Senior police officers tell Congress why they are the "first preventors of terrorism."
Local law enforcement is the first defense against violent domestic Islamist extremism, a panel of the nation's top cops said today before the Senate Homeland Security and Government Affairs Committee.
The hearing discussed the role of law enforcement in countering violent Islamist extremism.
"No agency knows their landscape better than local law enforcement; we were designed and built to be the eyes and ears of communities—the First Preventers of terrorism," said Deputy Chief Michael Downing of the Los Angeles Police's Counter Terrorism and Criminal Intelligence Bureau.
One major role for police to play, said Downing, is that of educator. Discerning lessons from Europe, police must teach communities about the dangers of extremism and combat hurtful rumors and myths that may alienate communities already at risk of radicalization. Alienated communities, he reminded legislators, are a breeding ground and safehaven for terrorists, an important lesson from Europe that Americans must learn.
The LAPD has created the position "Terrorism Liaison Officers" (TOCs) to educate police personnel and the community about what signs may indicate an individual's or communities' adherence to violent extremism.
Officers at the LAPD's Counter Terrorism and Criminal Intelligence Bureau are trained by outside experts to be culturally sensitive to Muslims and knowledgeable of Islam when in the field.
The "ultimate goal" of this culturally sensitive approach, said Downing, is to preserve the Muslim-American community's continued loyalty and good citizenship to the country.
In preserving good will in Muslim communities, law enforcement is, in fact, advancing its intelligence agenda by fostering an environment that maximizes tips and leads surfacing from those same communities. The long-term solution to this radicalization problem will come from Muslim communities themselves.
In Kansas City, Missouri, the police department has developed the Counter Terrorism Patrol Strategy Project which translated current police and investigation methods into the counterterrorism context.
One major part of the strategy is the Community Oriented Policing (COP) component, which brings together personnel well-versed in COP tenets to use their experience to identify suspicious behavior related to terrorism. Neighborhood relations are stressed so trust can be built, the goal being increased information-sharing between police and the Muslim community.
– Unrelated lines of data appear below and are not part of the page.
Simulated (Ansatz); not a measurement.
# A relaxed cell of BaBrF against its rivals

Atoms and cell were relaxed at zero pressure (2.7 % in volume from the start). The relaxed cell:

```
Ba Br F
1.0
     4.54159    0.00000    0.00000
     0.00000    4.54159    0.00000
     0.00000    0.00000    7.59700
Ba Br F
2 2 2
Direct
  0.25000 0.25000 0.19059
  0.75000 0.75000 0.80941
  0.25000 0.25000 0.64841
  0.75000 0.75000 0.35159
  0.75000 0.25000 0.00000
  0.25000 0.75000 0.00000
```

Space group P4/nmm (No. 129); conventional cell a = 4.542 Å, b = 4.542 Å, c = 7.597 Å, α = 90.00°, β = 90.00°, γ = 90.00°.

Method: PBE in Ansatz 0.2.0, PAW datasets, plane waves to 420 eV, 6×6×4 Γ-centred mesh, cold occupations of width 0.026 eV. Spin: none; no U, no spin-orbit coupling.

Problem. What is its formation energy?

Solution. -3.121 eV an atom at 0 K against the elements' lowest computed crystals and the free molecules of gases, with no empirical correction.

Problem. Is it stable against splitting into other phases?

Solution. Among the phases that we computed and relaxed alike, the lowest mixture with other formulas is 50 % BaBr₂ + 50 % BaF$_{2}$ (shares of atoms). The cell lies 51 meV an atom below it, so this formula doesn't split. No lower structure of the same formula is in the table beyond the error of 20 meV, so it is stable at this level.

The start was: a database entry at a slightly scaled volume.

The project's officers also get extensive schooling on Islam like LAPD counterterrorism officers.
"Understanding Islamic culture," said Major Thomas Daily of the Homeland Security Division of the Kansas City Police Department, "enables the officers to better understand the differences between westerners and the people of Islam which is useful in interactions, gaining their confidence, and building relationships."
Witnesses also spoke about how their departments built up their intelligence collection and sharing capabilities, linking in with local, state, and federal authorities.
In 2005, the Miami-Dade Police Department (MDPD) created a Homeland Security Bureau (HSB), which is its one-stop shop for its intelligence activities. Critical intelligence collected and analyzed within is sent to other federal, state, and local law enforcement agencies when pertinent. The HSB also produces security and vulnerability assessments to identify potential terrorist targets.
Kansas City's multi-agency Terrorism Early Warning (TEW) Center provides another example of a fusion center receiving intelligence from all levels and sectors of government, where the intelligence received and analyzed is run through databases linked to regional, state, and federal agencies.
During testimony, the LAPD's Daily unveiled a new community mapping project that will collect demographic information on the city's Muslim communities to help police better understand the similarities and differences within.
"It is our hope to identify communities, within the larger Muslim community," said Daily, "which may be susceptible to violent ideologically-based extremism and then use a full-spectrum approach guided by an intelligence-led strategy."
He said the information will be collected with the help of local Muslim groups to keep the process open and transparent.
Taken together, these local efforts are critical to fighting terrorism, said Michael Ronczkowski , major of the MDPD's HSB, because "local law enforcement is far more likely to encounter an Islamic extremist during the performance of their daily duties than a federal investigator."
Ronczkowski singled out traffic stops as an area where more police attention should be focused. "Traffic stops, traffic crashes, and citations (parking and moving) are all opportunities to observe behaviors and actions that may be patterns of extremist actions."
He noted that three of the 19 hijackers that attacked the United States on 9-11 had been stopped by police but let go, including the plot's operational leader, Mohammed Atta.